A little appreciated stock market truism is that issues of convertible bonds actually cause short selling

Update : 06 Oct 2023, 01:32 PM

Rivian (NASDAQ: RIVN) stock is down 23% on the day. RIVN stock is down because they did a capital raise. More importantly, Rivian raised more capital through an issue of convertible bonds. This is an expensive way of raising money, true, but that’s not really the significant point here. By their nature, or perhaps the reaction to, a convertible bonds causes short selling of the stock. Therefore an issue of a convertible is likely to reduce that common stock price. This is just the way that it works.

Rivian itself is an EV maker of course. Backed by Amazon, so we know that management is going to be operationally competent - something we’d not say about Lordstown or Mullen Auto perhaps. One of those already in Chapter 11 and we’d all be pretty surprised if the other doesn’t follow soon enough. Amazon’s involvement doesn’t mean that Rivian is going to break through, as Tesla did, but it raises the odds. Maybe they will be able to confront that coming wall of Chinese competition from the likes of Xpeng and BYD. Don’t forget, the American market is protected by those 25% tariffs on Chinese imports. 

So, there’s a hope at least, shall we say, that Rivian is a real contender. But why should the RIVN price drop 23% on the issue of a bond? Seems a bit excessive. Ah, but a convertible bond is different.

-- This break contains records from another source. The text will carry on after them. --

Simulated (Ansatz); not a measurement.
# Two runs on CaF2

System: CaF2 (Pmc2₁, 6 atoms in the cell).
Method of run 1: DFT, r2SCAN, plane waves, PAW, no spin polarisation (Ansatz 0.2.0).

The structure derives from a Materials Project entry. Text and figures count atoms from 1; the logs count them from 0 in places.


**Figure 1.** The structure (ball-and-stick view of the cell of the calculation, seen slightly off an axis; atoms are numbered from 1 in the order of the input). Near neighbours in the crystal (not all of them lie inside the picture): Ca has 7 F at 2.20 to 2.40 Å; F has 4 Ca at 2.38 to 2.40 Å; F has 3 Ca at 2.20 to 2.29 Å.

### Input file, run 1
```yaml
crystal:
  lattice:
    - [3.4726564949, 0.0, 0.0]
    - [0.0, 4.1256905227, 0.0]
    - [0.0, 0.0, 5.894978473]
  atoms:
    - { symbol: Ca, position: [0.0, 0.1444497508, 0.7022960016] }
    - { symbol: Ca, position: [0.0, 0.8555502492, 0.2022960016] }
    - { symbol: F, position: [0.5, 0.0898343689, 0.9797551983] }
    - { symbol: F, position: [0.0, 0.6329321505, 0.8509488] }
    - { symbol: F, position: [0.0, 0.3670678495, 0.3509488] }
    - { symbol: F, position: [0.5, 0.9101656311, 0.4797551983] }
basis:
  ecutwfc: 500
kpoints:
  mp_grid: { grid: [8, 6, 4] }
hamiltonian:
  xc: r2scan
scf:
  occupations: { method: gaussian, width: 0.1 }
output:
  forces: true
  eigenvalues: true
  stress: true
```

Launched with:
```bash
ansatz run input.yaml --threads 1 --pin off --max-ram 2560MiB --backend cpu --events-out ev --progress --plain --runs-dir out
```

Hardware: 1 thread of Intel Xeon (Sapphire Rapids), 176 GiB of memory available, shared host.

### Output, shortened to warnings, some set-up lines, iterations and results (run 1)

Rivian stock price from Google Finance

We can think of this as a purely technical issue but it’s a real one so we should understand it. The convertible bond is issued, it can either be repaid with cash on maturity or be converted to equity, common shares. It pays bond interest in between now and then. So, for a holder of the convertible note or bond this is like owning the equity but also getting a bond interest payment along the way. 

It’s possible to take this further too. If the convertible holder short sells the common equity at the same time as buying the bond then they’ve locked in a profit. If the share price rises above the conversion price then they convert, deliver stock into their short position. They’ve received bond interest. If the equity doesn’t rise to the conversion price then they get their cash back, plus the bond interest, and have made a profit on the short position. The outcome of this is that they don’t need to take a view on Rivian equity - it still makes sense to short the equity and own the convertibile. The limitation on this position is that the carry cost of the short position needs to be less than the bond interest being paid. Assuming that’s true then a convertible bond issue will - will - lead to short selling.

Yes, this is a technical issue but it’s one that matters. Issuing a convertible bond puts downward pressure on the common equity price.